Friday, 23 August 2019

Conversion of empty shop into homes splits villagers

PLANS to transform an empty shop in Wargrave into homes have divided opinion among villagers.

Gavin Frost already has planning permission to turn the space above the former Wargrave Antiques premises in High Street into a flat and this work is currently taking place.

Now he wants to convert the former shop area into residential use as well.

The business closed in 2016 when owner John Connell retired due to ill-health. His family wanted to convert the whole property into four flats as there was no interest in the shop as a business premises, despite the asking price being lowered.

Wokingham Borough Council refused permission on the grounds of loss of retail space and the “excessive” density and footprint of the development in the Wargrave conservation area.

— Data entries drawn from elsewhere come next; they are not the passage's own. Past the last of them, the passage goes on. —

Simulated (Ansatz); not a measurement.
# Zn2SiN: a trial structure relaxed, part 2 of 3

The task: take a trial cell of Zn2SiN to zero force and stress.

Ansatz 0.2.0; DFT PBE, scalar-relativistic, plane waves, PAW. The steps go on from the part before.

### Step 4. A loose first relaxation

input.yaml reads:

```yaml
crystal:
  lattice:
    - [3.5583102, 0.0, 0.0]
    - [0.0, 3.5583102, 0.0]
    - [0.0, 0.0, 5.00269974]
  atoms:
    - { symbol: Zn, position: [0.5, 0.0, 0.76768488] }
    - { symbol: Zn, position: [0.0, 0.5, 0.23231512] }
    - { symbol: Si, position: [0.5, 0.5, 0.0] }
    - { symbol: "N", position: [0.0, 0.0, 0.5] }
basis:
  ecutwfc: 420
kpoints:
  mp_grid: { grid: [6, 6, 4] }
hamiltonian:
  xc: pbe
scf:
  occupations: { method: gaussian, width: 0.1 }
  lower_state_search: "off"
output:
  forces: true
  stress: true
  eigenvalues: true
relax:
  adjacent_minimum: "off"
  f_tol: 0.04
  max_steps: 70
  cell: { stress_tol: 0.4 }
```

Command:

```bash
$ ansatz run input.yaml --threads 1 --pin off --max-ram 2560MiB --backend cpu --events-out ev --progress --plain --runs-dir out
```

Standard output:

Mr Frost’s latest application says the change of use would provide “good family accommodation in a village where there is a lack of affordable dwellings”. It adds: “It will provide much-needed accommodation in the area for people of all age groups and the use of the building as a residential unit will bring it back to life.”

A three-week consultation on the proposed change of use prompted mixedresponses from residents.

Michael Porter, of Station Road, supported the application. He said: “It is futile to pretend that there is any demand for conventional shops on Wargrave high street due to lack of footfall and limited parking facilities.

“The reality of the situation should be accepted as it will greatly improve the appearance of what is becoming a very desolate looking area.”

But Corinne Cockrell, of Church Street, said: “The loss of retail premises within Wargrave has diminished the vibrancy of the village and reduced local employment. There are already extremely severe pressures on car parking locally and the addition of each extra residential unit will exacerbate this problem unacceptably, especially as most households now own more than one car.”

Michael Simpson, of Church Street, whose back garden backs on to the property, also objected.

He said: “Whether two or three units, this additional development is intensive and will further impact the weekend and evening parking issues in the High Street and Church Street area.

“There is already inadequate parking provision in the area and the council simply can’t keep allowing more and more developments when this issue has not been addressed. The loss of yet another residential space will further impact the look and feel of the conservation area. I also don’t believe there isn’t demand for the ground floor space for commercial use.”

Repeated efforts to lease the property have failed. National businesses, including Tesco, Starbucks and Timpson, have all turned down invitations to take it on.

A report by the council said: “Demand for a retail unit in Wargrave High Street is simply not there, as evidenced by the lack of serious lease offers received in nearly three years.

“The building has been promoted consistently via the most popular online marketing portals, via direct communication with local and national businesses and by word of mouth within the community.

“Concessions, including a rental value 19 per cent lower than the area average, short-term leases and the promise of a fully refurbished unit have still not generated any serious interest.

“Unless a change of use is granted, the building shall, sadly, remain derelict and detract from the historic beauty of Wargrave.”

The borough council will make the final decision.